Created attachment 863569 [details]
geo-rep logs from one Active nore
Description of problem:
While doing geo-replication one of the gsyncd in master crashed with OsError. And later few file deletes are not synced to slave and I believe this is the reason for the same.
Version-Release number of selected component (if applicable):
[root@mustang ~]# gluster --version
glusterfs 3.5.0beta3 built on Feb 15 2014 13:24:29
Repository revision: git://git.gluster.com/glusterfs.git
Copyright (c) 2006-2011 Gluster Inc. <http://www.gluster.com>
GlusterFS comes with ABSOLUTELY NO WARRANTY.
You may redistribute copies of GlusterFS under the terms of the GNU General Public License.
Once out of one try
Steps to Reproduce:
1. Create and start geo-rep from 2*2 distributed-replicated master node to 282 distributed-replicated slave nodes.

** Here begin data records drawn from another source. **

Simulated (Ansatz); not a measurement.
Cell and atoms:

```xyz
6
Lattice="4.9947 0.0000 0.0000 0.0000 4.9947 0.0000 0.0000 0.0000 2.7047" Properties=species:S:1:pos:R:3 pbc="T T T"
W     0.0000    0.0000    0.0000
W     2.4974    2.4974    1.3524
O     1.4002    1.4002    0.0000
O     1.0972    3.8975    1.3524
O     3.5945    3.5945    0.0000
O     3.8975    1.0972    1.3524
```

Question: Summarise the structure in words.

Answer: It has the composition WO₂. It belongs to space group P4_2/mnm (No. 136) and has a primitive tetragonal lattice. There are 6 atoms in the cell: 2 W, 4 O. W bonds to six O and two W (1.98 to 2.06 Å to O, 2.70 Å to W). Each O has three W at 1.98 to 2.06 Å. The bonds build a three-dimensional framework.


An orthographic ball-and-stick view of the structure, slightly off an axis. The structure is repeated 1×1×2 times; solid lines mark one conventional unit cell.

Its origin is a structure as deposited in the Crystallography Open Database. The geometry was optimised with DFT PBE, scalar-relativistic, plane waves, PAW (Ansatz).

2. Now create some files (untar linux kernel)
3. Wait for the crash to happen in one of the nodes.
[2014-02-15 14:01:47.166320] W [master(/rhs/bricks/brick2):877:process] _GMaster: incomplete sync, retrying changelogs: XSYNC-CHANGELOG.1392452987
[2014-02-15 14:02:56.410913] E [syncdutils(/rhs/bricks/brick2):240:log_raise_exception] <top>: FAIL:
Traceback (most recent call last):
File "/usr/local/libexec/glusterfs/python/syncdaemon/gsyncd.py", line 150, in main
File "/usr/local/libexec/glusterfs/python/syncdaemon/gsyncd.py", line 542, in main_i
local.service_loop(*[r for r in [remote] if r])
File "/usr/local/libexec/glusterfs/python/syncdaemon/resource.py", line 1176, in service_loop
File "/usr/local/libexec/glusterfs/python/syncdaemon/master.py", line 467, in crawlwrap
File "/usr/local/libexec/glusterfs/python/syncdaemon/master.py", line 1137, in crawl
File "/usr/local/libexec/glusterfs/python/syncdaemon/master.py", line 884, in upd_stime
File "/usr/local/libexec/glusterfs/python/syncdaemon/master.py", line 658, in sendmark
File "/usr/local/libexec/glusterfs/python/syncdaemon/master.py", line 152, in set_slave_xtime
self.slave.server.set_stime(path, self.uuid, mark)
File "/usr/local/libexec/glusterfs/python/syncdaemon/resource.py", line 1163, in <lambda>
slave.server.set_stime = types.MethodType(lambda _self, path, uuid, mark: brickserver.set_stime(path, uuid + '.' + gconf.slave_id, mark), slave.server)
File "/usr/local/libexec/glusterfs/python/syncdaemon/resource.py", line 299, in ff
File "/usr/local/libexec/glusterfs/python/syncdaemon/resource.py", line 496, in set_stime
Xattr.lsetxattr(path, '.'.join([cls.GX_NSPACE, uuid, 'stime']), struct.pack('!II', *mark))
File "/usr/local/libexec/glusterfs/python/syncdaemon/libcxattr.py", line 66, in lsetxattr
File "/usr/local/libexec/glusterfs/python/syncdaemon/libcxattr.py", line 25, in raise_oserr
raise OSError(errn, os.strerror(errn))
OSError: [Errno 2] No such file or directory
[2014-02-15 14:02:56.412710] I [syncdutils(/rhs/bricks/brick2):192:finalize] <top>: exiting.
[2014-02-15 14:02:56.428134] I [monitor(monitor):81:set_state] Monitor: new state: faulty
There should be no crash.
I saw this crash twice in one node and once in other node. Also they recovered themselves, but after it came back online, I did some deletes on master which didn't get synced to slave. I guess this might be the reason. I will do some more checks and log a different bug if I think that's caused by different bug.
Will upload those files.
Created attachment 863570 [details]
gsync log from another "Active" node
Anything in geo-rep mount logs?
Please attach those too.
From the logs, geo-replication is running in xsync mode as the main crawl loop.
It seems that a brick got killed (or a crash), due to which geo-replication daemon started running in xsync mode. As this mode cannot handle deletes (and renames), that's why the deletes were not propagated to the slave.
For the OSError backtrace, I would need the geo-rep mount logs.
The deletes were done once all data were synced. And at that point all the gsyncd were up.
The testcase is very simple and reproducible every time. I don't have the setup now. You should be able to reproduce is in the dev environment itself.
pre-release version is ambiguous and about to be removed as a choice.
If you believe this is still a bug, please change the status back to NEW and choose the appropriate, applicable version for it.